When I tried mushies I actually became a lot more conservative. I realized black people were scary when a friend turned on rap music, it sounded evil. I was basically a SJW at the time and was horrified at the discovery that I'm 'racist'. I also realized I wanted kids some day, and wanted to become a better, healthier person. I don't understand how anyone could let their lives go to shit after trying psychedelics, or why anyone would take them frequently. Someone told me that bad trips are more useful than good ones. I think what you said supports that. If people get too comfortable they get lazy. A bad trip is upsetting because reality is upsetting, and should motivate people to get their lives together. Not everyone can handle it though.

Tandemlee ago

almost every interaction between people is guided by evil and greed and power

This is profound and true.

not_drunk ago

and try on alot of acid,

never look at the world the same again.

Goyana_punch ago

I am 6 years sober because of exactly this

chirogonemd ago

Yeah, that drug was developed as part of MKUltra, literally as an agent to disassociate and fragment the human personality - basically to remove individuality. We're all adults, but maybe don't.

Granite_Pill ago

Nah, that's just a phase. Once you're red-pilled, the trip is totally different.

projection ago

“As somebody who has steered clear of synthetics and natural psychedelics, I can say that all of the people in my life . . .”

Psychedelic usage patterns and outcomes are really only indicative of the user and their respective intention, wisdom, intelligence (IQ and emotional) and psychological flaws. Essentially, poorly prepared, lower calibre users will have less productive experiences. For this reason, I think most people probably shouldn’t take psychedelics.

“the collective isn't what is at stake in our world today - in fact, it's the enemy.”

I think the ‘collectivism’ or ‘oneness’ experienced with psychedelics is completely unrelated to the collectivism of Communism.

Aldous Huxley said:

“To be shaken out of the ruts of ordinary perception, to be shown for a few timeless hours the outer and inner world, not as they appear to an animal obsessed with survival or to a human being obsessed with words and notions, but as they are apprehended, directly and unconditionally, by Mind at Large — this is an experience of inestimable value to everyone and especially to the intellectual.”

"An intellectual is a person who has discovered something more interesting than sex.”

"We as personalities — as what we like to think of ourselves as being — are in fact only a very small part of an immense manifestation of activity, physical and mental, of which we are simply not aware. We have some control over this inasmuch as some actions being voluntary we can say, I want this to happen, and somebody else does the work for us. But meanwhile, many actions go on without our having the slightest consciousness of them, and … these vegetative actions can be grossly interfered with by our undesirable thoughts, our fears, our greeds, our angers, and so on . . .

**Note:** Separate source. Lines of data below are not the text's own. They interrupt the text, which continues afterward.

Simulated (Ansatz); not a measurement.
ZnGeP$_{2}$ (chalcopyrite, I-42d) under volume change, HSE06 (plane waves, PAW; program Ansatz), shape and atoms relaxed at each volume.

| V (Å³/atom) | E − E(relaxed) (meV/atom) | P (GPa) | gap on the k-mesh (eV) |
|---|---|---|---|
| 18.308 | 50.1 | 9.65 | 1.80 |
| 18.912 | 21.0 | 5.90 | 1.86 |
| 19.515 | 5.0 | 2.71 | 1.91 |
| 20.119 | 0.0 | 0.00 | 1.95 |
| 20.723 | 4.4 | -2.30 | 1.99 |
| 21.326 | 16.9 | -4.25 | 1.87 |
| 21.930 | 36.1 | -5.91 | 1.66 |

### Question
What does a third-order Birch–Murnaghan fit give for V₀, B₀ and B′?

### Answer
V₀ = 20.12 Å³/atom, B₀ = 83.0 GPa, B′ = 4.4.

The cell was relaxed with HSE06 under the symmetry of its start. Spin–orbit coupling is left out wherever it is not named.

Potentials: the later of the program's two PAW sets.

The question then arises, How are we related to this? Why is it that we think of ourselves as only this minute part of a totality far larger than we are — a totality which according to many philosophers may actually be coextensive with the total activity of the universe?”

chirogonemd ago

I disagree with no part of what Huxley said, but the problem of the one and the many isn't solved by them. I also would agree with you that 'oneness' and collectivism as experienced on a trip are different than Communism, if we are taking each as discrete phenomena. But I'd rather take them as participating in a larger principle of dissolving the individual, which one could not argue both do. I do this because I am trying to focus attention on the individual itself, what's really threatened by the collective principle.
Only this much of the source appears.